Once all cities are joined by railway tracks, the second part of the game starts. Players race their trains along the tracks between randomly-chosen pairs of cities; just as in real life, players must pay other players to use elements of their track if they don't have a complete route of their own. The choice of routes raced is random; each city is used one or more times. Money is awarded to the trains that arrive first and second, and the player with the most money when all routes have been raced is the winner.
In the 1980s, the game was formally published first by Butehorn and then by Schmidt Spiele (from 1981), both in Germany, and won the Spiel des Jahres in 1984. But it was the mass-market Games Workshop edition that brought it to many people's attention. The GW game board was made of laminated card, with a map of Central England on one side and the Western USA on the other; pens, dice and small plastic trains were also included. The game has subsequently been republished under its German name, Dampfross, initially by Laurin (1990) and then by Queen Games (1995). In 1998 Watts sold the rights to all Rostherne Games to Theo Clarke.
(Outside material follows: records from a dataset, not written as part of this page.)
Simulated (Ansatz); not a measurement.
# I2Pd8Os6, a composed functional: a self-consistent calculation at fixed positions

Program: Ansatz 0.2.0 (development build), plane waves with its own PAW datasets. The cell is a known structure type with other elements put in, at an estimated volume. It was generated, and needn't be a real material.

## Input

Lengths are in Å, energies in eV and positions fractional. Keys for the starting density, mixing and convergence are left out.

Initially, the towns on the maps were indexed by the 36 numbers 11-66, allowing a town to be randomly generated by rolling two standard dice. Some towns could have more than one index number associated with them; for example, on maps that included London, it was usual for London to have 4 or even 6 index numbers to reflect its size. As Watts' experience increased, map design got more complex. It became standard for a map to have six "special runs" to destinations at the edges of the map, or special classes of town (for example, sea ports). The first digit of a town's number was considered its "sector" and in postal games GMs would ensure that in the racing phase each sector would see one race to each other sector and one to a special run, to ensure a uniform distribution of the races. In the game's late-1980s and early-1990s heyday, Watts appeared to target a more "gamer" than "family" audience, producing maps on larger hex sheets and with 52 towns indexed by cards rather than the 42 given by the towns + special runs. This led to games taking longer to complete; this appears to have been unpopular with the market, as from 1992 on new map designs in general went back to having 36 towns + special runs and using smaller hex sheets. At this point Watts began to make more use of "small towns", towns which shared their index number with one other town and only scored 3 points rather than 6 for the first player to connect to them; this seems to have been a compromise to allow him to encourage the development of historically occurring tracks without lengthening the game.
The original maps are now out of print. Nevertheless, hundreds of after-market maps have been developed for Railway Rivals (including one for Middle-earth), and they can be developed straightforwardly by enthusiasts. It is also interesting to compare the results of games of Railway Rivals with the way that real railways developed in a particular area.